Aichi University, a partner institution of the Ministry of Culture through the Spotlight Taiwan project in Japan, will organize a series of seminars and film screenings under the theme "Cultural Impact of the New Southbound Policy" from Sept. 15 through Oct. 14.
Marking its fifth year of Spotlight Taiwan participation this year, Aichi University will collaborate with Kansai University, Kinjo Gakuin University, and Taiwanese scholars to examine and discuss the historic and contemporary relations between Taiwan and Southeast Asia.
Director Chu Wen-ching (朱文清) of the Taipei Cultural Center in Tokyo noted that the previous administration under President Lee Teng-hui (李登輝) had proposed a similar southbound policy to diversify ties with regional states.
When President Tsai Ing-wen (蔡英文) took office in 2016, she launched the New Southbound Policy to actively boost ties with Southeast Asian states, as well as with regional players such as India and Australia, and promote exchanges in culture, tourism, and skills, he added.
In response, the Ministry of Culture has established its Southeast Asia Advisory Committee in 2015 to strengthen cultural ties with Southeast Asian nations.
Scheduled for Osaka, the first seminar will invite scholars Cheng Ching-ren (鄭欽仁), Hsueh Hua-yuan (薛化元), and Wu Chieh-min (吳介民) to discuss historical policies for enhancing cooperation between Taiwan and Southeast Asian countries in the past, and explore how to annul China's influence while seeking to advance ties with regional partners.
The second seminar scheduled for Sept. 30 will invite professor Hsia Hsiao-chuan (夏曉鵑) to explore issues relating to migrant workers and foreign spouses under the impact of globalization.
The third seminar and accompanying film screenings, titled "Look South・ Southbound: Political Insights on the Visual Arts of Taiwan," will be held on Oct. 14 by Nagoya University, Kansai University, and Kinjo Gakuin University.

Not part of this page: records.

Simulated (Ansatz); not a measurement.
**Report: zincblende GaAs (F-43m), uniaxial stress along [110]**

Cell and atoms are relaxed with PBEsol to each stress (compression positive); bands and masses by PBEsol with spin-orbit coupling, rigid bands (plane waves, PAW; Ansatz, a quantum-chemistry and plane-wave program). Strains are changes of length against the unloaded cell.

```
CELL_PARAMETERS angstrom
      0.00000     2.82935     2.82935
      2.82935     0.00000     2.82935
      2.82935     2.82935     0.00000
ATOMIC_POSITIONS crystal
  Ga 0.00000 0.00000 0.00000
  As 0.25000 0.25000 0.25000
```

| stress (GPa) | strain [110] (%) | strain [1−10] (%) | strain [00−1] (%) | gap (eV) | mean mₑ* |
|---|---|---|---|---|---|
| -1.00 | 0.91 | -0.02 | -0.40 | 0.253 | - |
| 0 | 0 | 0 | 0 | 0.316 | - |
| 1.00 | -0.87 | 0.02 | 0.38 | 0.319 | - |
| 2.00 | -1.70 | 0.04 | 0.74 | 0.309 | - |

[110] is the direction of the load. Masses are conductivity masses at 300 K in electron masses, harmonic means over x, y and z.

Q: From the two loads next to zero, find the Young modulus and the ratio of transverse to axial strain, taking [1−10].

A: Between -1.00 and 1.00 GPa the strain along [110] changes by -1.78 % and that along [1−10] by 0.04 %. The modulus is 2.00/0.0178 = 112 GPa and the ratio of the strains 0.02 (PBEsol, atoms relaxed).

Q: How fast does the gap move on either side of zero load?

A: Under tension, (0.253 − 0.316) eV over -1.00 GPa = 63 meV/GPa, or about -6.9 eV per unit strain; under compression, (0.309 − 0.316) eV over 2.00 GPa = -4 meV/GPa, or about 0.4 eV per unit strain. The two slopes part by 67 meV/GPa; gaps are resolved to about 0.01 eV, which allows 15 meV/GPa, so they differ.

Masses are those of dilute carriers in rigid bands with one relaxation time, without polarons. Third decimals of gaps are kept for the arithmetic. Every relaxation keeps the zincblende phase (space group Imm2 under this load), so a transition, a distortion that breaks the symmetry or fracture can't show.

The event will invite scholars and directors including Kuo Liang-yin (郭亮吟), Shuhei Fujita (藤田修平), Chen Ru-shou (陳儒修), Wang Ya-wei (王亞維), Qiu Kun-liang (邱坤良), Sing Song-yong (孫松榮), and Wu from the Osaka seminar to hold a discourse on Taiwan's historical perceptions of itself and the surrounding Southeast Asian states.
The seminar will also explore how Taiwan's contemporary visual artworks provide a new interpretive set of lens for understanding migrant workers and new immigrants from Southeast Asia.